Arkose Labs Command Center @ Arkose Labs
Role | Lead Product Designer
Duration | 1 year+
Project Contributions | UX Portal Design Delivery
Tools Used | Figma
Background
The Arkose Labs Command Center is the redesign project of the original Arkose Labs customer portal / dashboard, where our customers could find basic metrics around how the Arkose Labs Platform helped protect their business. The redesign project scope included a larger set of data insights and self-service functions for monitoring and managing applications protected by the Arkose Labs Platform. The goal of this project was to create several views of customizable dashboards that empower security analysts and business users to better understand and mitigate attacks on Arkose Labs Platform protected applications. Other overall functionalities include: User Management, Dashboard (includes data visualizations such as Risks, Traffic, Top Telltales, Top 10 Platforms, & Quota Usage), Truth Data, Enforce (Challenge Strategy + Styling for the Enforcement Challenge), Data Explorer (SQL-like interface to look at sessions)…and some future features. Stay tuned ;)
Design Process + Journey
User Research
Since this customer portal / dashboard project was a redesign project, my team had the opportunity to look at the old portal and interview customers like Twitch and Microsoft to better understand what features were missing in the current portal and what features they would like to see. Our customers helped point out a lot of creative features existing self-service portals had to gather better data insights for their respective companies. This user research helped fuel what we needed in terms of how we wanted to structure the UX of the portal, and from that, the Arkose Labs design system was born.
Design System Components
Initial Wireframes
Click through the slideshow below to see some of the initial wireframes and data visualization layouts.
Final Product
Click through the slideshow below to experience the new UX of the Arkose Labs Command Center.
Takeaways
The Arkose Labs Command Center was a massive success with a lot of our enterprise and SMB customers. We were able to increase user engagement from the previous portal design, that had about 1-2 security analysts per customer, to around 12 average users that signed up for the brand new launch of the Command Center. The types of users that onboarded into the new Arkose Labs Command Center included security analysts, project managers, tech champions, and business stakeholders, which truly expanded the various use cases of the new customer portal.
From a design perspective, I learned quite a bit on this project, especially since both a large portal and design system were created as a result of the redesign. While coming up with initial concepts and wireframes, we had many, many layers nested within other layers that I was often confused with because we were constantly prototyping so quickly. The goal was to get a working prototype out to both internal stakeholders and selected customers to really test how the redesign would solve a lot of customer problems initially designed.

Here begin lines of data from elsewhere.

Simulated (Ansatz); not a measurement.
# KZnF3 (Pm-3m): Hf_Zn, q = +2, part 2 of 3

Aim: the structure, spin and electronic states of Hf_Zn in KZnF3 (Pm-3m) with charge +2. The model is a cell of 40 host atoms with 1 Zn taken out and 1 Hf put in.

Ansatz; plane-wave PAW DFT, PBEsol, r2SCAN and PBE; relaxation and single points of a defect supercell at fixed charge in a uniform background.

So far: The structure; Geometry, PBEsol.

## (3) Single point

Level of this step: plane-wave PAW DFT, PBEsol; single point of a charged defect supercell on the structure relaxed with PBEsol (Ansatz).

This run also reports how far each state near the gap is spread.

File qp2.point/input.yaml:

However, when the time came to turn low-fidelity designs into high-fidelity designs, all these layers got jumbled up and hard to parse through. As a result of this, I went through a “clean up” project to help resolve a lot of layers for my own sake, as well as for seamless developer handoff. Oftentimes, when a Figma file would be handed off to our development team, a developer couldn’t differentiate the color difference between a border or a fill, because it was hidden behind layers of layers. I learned quickly that in order to set yourself up for success as a designer, you need to be able to rapidly prototype fast and early, while also keeping a clean Figma board.